On April 23, the U.S. Supreme Court will take up a case that should resolve the issue. The justices will hear an appeal brought by the Trump administration of a federal district judge’s ruling that invalidated U.S. Secretary of Commerce Wilbur Ross’ 2018 decision to add a citizenship question to the next census.

The stakes are high. The census is used to apportion members of the U.S. House of Representatives and state legislatures, as well as to allocate billions of dollars in federal aid.

Challengers to the citizenship question point to an estimate—from the Census Bureau’s own experts—that asking about citizenship would cause some 6.5 million people not to respond to the questionnaire. Five states—Arizona, Florida, Illinois, New York and Texas—face a “substantial” risk of losing a seat in the House as a result, and California faces a “certainly impending” risk, the federal district judge found.

“The concern among immigrant communities has always been that a question about citizenship will drive down census participation among immigrants, Hispanics and people who live in mixed-status households,” says Dale Ho, director of the Voting Rights Project of the American Civil Liberties Union, which represents the New York Immigration Coalition and four other immigrant organizations that challenged Ross’ decision.

“This will cause the census to lose some distributive accuracy, and the result of that will be a malapportionment of political representation and will threaten the accurate distribution of federal funds,” Ho adds.

With U.S. Department of Commerce v. New York, the high court will consider, for the second year in a row, a high-profile Trump administration policy in its April argument session. Last year it was the administration’s entry ban on travelers from a handful of predominantly Muslim countries, which the justices upheld 5-4 in Trump v. Hawaii at the end of its term.

The census case “involves an issue of imperative public importance,” U.S. Solicitor General Noel Francisco told the justices when asking them to grant review of the case without the parties having to go through a federal appeals court.
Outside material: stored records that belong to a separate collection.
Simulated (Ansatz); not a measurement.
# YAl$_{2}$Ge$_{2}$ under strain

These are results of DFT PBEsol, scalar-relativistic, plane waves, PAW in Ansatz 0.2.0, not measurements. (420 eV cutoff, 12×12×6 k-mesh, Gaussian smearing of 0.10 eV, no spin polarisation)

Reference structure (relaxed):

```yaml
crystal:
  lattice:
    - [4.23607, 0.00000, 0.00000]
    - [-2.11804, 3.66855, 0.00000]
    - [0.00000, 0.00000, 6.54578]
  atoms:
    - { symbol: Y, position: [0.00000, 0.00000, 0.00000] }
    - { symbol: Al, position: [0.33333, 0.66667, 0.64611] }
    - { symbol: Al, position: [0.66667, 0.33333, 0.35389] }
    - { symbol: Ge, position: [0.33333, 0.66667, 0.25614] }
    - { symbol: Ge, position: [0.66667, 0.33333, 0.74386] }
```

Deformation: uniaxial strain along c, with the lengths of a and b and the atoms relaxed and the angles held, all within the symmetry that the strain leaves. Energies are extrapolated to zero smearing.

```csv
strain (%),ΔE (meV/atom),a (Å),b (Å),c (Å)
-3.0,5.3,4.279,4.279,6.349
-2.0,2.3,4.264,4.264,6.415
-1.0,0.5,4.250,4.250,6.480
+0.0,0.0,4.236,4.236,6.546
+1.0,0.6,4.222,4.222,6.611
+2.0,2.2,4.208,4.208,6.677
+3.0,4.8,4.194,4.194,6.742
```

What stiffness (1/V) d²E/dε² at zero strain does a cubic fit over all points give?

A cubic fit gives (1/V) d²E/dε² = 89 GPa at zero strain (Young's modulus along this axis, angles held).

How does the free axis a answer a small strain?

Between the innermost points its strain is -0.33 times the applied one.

“The judgment below takes the unprecedented step of striking a demographic question from the decennial census and thereby preventing the secretary of commerce from exercising his delegated powers to ‘take a decennial census … in such form and content as he may determine,’ ” Francisco wrote, quoting a federal statute.

The two groups of challengers—the immigrant organizations on one hand and New York state, 17 other states and various local governmental agencies on the other—strongly defend the district judge’s ruling but more or less acceded to the Trump administration’s desire to have the Supreme Court take up the case this term. The justices granted review in January, and with the late April oral arguments, a decision is likely to come at or near the end the court’s term in late June, just before the Census Bureau’s deadline to go to the presses.

Question Not Unprecedented

A question about citizenship first appeared on the census in 1820, when Congress required enumerators to count the number of “Foreigners not naturalized.” Later, with the exception of 1840, a citizenship question appeared on every census through 1950.

After that, the census moved toward a short form for most households, while sending a longer form to a sampling of households that included the citizenship question.

After the 2000 census, the bureau replaced the long form on the decennial count with the American Community Survey, a detailed annual questionnaire of a sampling of the population to collect demographic data, including citizenship. It is not used for legislative apportionment.

In March 2018, Ross issued a memo directing the Census Bureau, which is part of the Commerce Department, to reinstate a citizenship question for the 2020 count. Ross said he was acting in response to a request from the Department of Justice, which had urged the move to better enforce the Voting Rights Act of 1965.

Ross testified before a House panel around the same time that in adding the question he was “responding solely” to the Justice Department’s request, and that he was “not aware” of any discussions about the question between the Commerce Department and the White House.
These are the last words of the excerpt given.